Idavr commented 3 years ago

Thanks for the assistance, I'll look into it. Troubleshooting since yesterday morning indicates that there is definitely something wonky with my personal phy set-up, but exactly what and how to fix it is vexing. Appreciate you taking the time to answer!

LaurenzMuessig commented 3 years ago

No worries. I hope you find the issue quickly. Good luck

Idavr commented 3 years ago

Update: It does seem like there is some kind of issue with the KS2.5 output, as even if I specify the correct channels the params.py file gets saved with 383 channels (instead of 385) and the dat-path is set to be the temp_wh.dat file instead of the raw .bin file. Running the same files through KS2 I had no trouble accessing them with phy and params.py was saved correctly.

LaurenzMuessig commented 3 years ago

I think it's supposed to be like that in KS 2.5. The output binary is the drift corrected raw data, so you should use that for the curation in phy (although tbh I don't see a big difference to the uncorrected raw data but I guess that depends how big the drift is in the dataset). That data will only contain the channels that are contained in the channel map, so it's missing at least the reference and the sync channel from a 1.0 probe.

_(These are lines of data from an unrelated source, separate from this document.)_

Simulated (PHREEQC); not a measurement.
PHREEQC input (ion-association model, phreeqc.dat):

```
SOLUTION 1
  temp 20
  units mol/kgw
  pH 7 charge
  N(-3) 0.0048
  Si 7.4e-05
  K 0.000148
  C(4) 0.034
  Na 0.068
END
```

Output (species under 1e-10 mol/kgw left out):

Idavr commented 3 years ago

Ah, ok. The error does seem to be related to the channels then, and there is nothing wrong with the files themselves (like I said, I can open them without problems when run through with KS2), but could this have something to do with some warnings that were thrown up when doing MexGPUall.m regarding spikedetector3.cu? It finished with Mex Compiled Successfully but noticing that all of the warnings referenced channel-related variables (like NchanMax and NchanUp) it made me curious.

marius10p commented 3 years ago

@ldavr, the mex compilation warnings have nothing to do with it. I'm trying to reproduce the problem on my end, will keep you posted.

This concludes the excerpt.